The Hate U Give (2018)
Directed by: George Tillman Jr.
Premise: Based on the novel by Angie Thomas. An African American teenager (Amandla Stenberg) lives in an impoverished and mostly black neighborhood but attends an affluent and predominantly white private school. When a black friend is shot by a white police officer, the tension in her identity is stretched to the limit.
What Works: 2018 has seen the release of several movies that dramatize the politics of the Black Lives Matter movement including Blindspotting, Sorry to Bother You, and (to a lesser extent) BlacKkKlansman. The Hate U Give is another of these films and it takes on issues of identity and civil rights very directly. The story unfolds from the point of view of Starr, an African American teenager played by Amandla Stenberg. A large part of the movie is about the complexity of Starr’s identity and that’s where the film excels. Starr is split between allegiance to her immediate community and the friends she’s made at school. The film deals with that complexity very well, examining identity in several facets, including the compromises Starr makes to appease her white peers and the tension those compromises create in other parts of her life. That tension boils over when Starr is witness to the shooting of an unarmed African American teenager by a white police officer. She knows that speaking out will shatter the delicate balance between her home and school identities and the movie draws out that tension in a way that is dramatic but also thoughtful. Actress Amandla Stenberg is terrific in the role of Starr. She feels authentically like a teenager. The film doesn’t box her in and allows Starr to want social justice but also to go to prom. The tension in Starr’s identity is evident underneath Stenberg’s performance and she puts a human face on the film’s politics. As a political film, The Hate U Give has a few impressive choices. One is to repurpose familiar images. The protest scenes are staged and shot to resemble news footage from the 2014 Ferguson protests. The film also takes a sharp dig at disingenuous clicktivism. The Hate U Give is in touch with this political moment and has something intelligent to say about it.

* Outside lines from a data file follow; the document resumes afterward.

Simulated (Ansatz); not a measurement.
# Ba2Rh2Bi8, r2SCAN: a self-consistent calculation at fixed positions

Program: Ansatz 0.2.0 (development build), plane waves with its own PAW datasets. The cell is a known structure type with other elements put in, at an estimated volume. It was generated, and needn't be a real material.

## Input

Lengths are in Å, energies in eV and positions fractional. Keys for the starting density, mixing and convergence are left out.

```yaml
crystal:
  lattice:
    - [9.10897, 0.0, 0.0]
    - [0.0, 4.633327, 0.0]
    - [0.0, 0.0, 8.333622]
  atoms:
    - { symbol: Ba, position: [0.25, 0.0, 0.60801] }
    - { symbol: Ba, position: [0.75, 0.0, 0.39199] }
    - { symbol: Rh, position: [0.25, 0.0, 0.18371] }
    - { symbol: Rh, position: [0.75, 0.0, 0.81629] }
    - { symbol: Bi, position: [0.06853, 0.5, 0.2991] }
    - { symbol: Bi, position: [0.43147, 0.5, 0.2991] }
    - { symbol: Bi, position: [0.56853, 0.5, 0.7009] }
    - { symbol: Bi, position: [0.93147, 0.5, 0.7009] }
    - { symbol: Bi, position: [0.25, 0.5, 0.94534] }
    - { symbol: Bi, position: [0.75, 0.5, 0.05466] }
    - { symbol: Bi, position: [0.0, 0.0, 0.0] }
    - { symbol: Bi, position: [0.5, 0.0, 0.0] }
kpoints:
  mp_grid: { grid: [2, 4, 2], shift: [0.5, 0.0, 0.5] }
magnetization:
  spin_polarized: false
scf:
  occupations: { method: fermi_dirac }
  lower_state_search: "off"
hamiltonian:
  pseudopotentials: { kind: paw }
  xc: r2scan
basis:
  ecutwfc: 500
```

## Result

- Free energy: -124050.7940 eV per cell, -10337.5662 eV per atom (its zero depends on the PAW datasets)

What Doesn’t: The Hate U Give is a movie with a political agenda on its sleeve. That in itself is not a problem—art ought to have something to say—but the movie is very didactic and increasingly so as it goes along. At times the filmmakers lecture the audience as opposed to dramatizing the conflicts and allowing the political point to emerge organically. This is most evident in the voiceover. That feature of the movie is quite effective at first, embedding us in Starr’s point of view and speeding us through the exposition, but by the end the voiceover is overused and over explains everything. As a political film, and especially as a Black Lives Matter movie, The Hate U Give will only speak to viewers already disposed to receive its message. The movie also strangely undermines itself in the ending. This story is intended to stir the viewer’s discontentment by exposing institutional racism and police violence. It does that but, after a series of false endings, The Hate U Give concludes on a finale that wraps everything up too neatly. The ending gives the impression that injustice has been solved and that undermines the urgency of the film’s political message.
Bottom Line: The Hate U Give combines righteous indignation with a considered take on current events. The movie occasionally stumbles over its own message, sacrificing drama for politics, but the central performance by Amandla Stenberg holds it together.